How to Write Product Descriptions That Actually Sell — A Guide for Design Yangu Designers
Most Kenyan designers upload great designs but write weak descriptions. Here's the 5-step formula to write product copy that turns browsers into buyers — with real examples.
You spent hours on that design. The lines are clean, the colours are fire, the concept is exactly what Nairobi's streets feel like at 7PM. You uploaded it to Design Yangu, hit publish, and then... nothing. Here's what nobody tells you: a great design in a bad listing is invisible. On a marketplace, your product description is your salesperson.
Every great product description on Design Yangu has five elements. Part 1: The Hook — one sentence that creates a feeling or makes a specific person say 'that's me.' Weak hook: 'Black t-shirt with Nairobi design.' Strong hook: 'For everyone who grew up in Eastlands and never forgot where they came from.' The hook describes the person who wears it, not the product.
Part 2: The Visual — 2-3 sentences describing what the product actually looks like, written to help someone picture themselves wearing it. 'Premium 100% cotton that washes soft without losing shape — the kind of tee you reach for first. Available in midnight black, clean white, and cement grey, with the design printed in crisp, fade-resistant ink.' 'Washes soft without losing shape' answers a buyer fear before they ask.
Part 3: The Occasion — 1-2 sentences telling the buyer when to wear it, where to take it, or who to give it to. This is the part that triggers the purchase decision. 'Perfect for campus, weekends in Westlands, or that friend who needs a birthday gift that isn't a generic mug.' Part 4: The Proof — if you have social proof, use it. Don't make up numbers. Add it when it's real.
Part 5: The Keyword Close — one natural sentence for Google that includes keywords buyers use when searching. 'A custom Kenyan t-shirt designed by a Nairobi artist — because your wardrobe should represent where you're from.' When someone types 'custom Kenyan t-shirt Nairobi' into Google, this is what gets your product to appear.

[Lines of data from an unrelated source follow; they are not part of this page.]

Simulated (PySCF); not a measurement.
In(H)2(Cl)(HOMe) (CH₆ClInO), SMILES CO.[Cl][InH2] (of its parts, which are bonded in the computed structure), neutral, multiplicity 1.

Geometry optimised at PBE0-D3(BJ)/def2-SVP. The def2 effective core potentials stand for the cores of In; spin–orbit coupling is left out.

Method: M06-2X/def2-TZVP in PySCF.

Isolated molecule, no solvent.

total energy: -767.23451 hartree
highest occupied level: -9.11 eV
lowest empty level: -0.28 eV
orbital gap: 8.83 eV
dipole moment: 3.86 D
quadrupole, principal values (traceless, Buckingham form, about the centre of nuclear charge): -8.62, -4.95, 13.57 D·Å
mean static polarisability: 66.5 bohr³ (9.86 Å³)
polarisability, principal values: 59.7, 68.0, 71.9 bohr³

Words that work on Kenyan buyers: Identity words like Kenyan-made, Nairobi, Eastlands, campus, local, diaspora. Quality signals: premium, fade-resistant, reinforced, 100% cotton, heavy-duty. Gift triggers: birthday gift, graduation gift, perfect for, ideal for. Payment comfort: M-Pesa checkout, delivered nationwide. Cultural resonance: Swahili, Afrika, street art, matatu, sawa sawa.
What not to write: Don't be vague ('Nice design' vs 'For the Nairobi creative who refuses to wear what everyone else is wearing'). Don't only list specs — put story at the top and specs at the bottom. Don't write for yourself — your inspiration matters less than the buyer's experience. Don't fake social proof.
Before hitting publish, run your description through this checklist: first line creates a feeling or describes a specific person, product details are written like they answer buyer questions, there's at least one sentence about when or where to use it, last sentence includes at least one search keyword, no spelling errors, and description is at least 4-6 sentences long.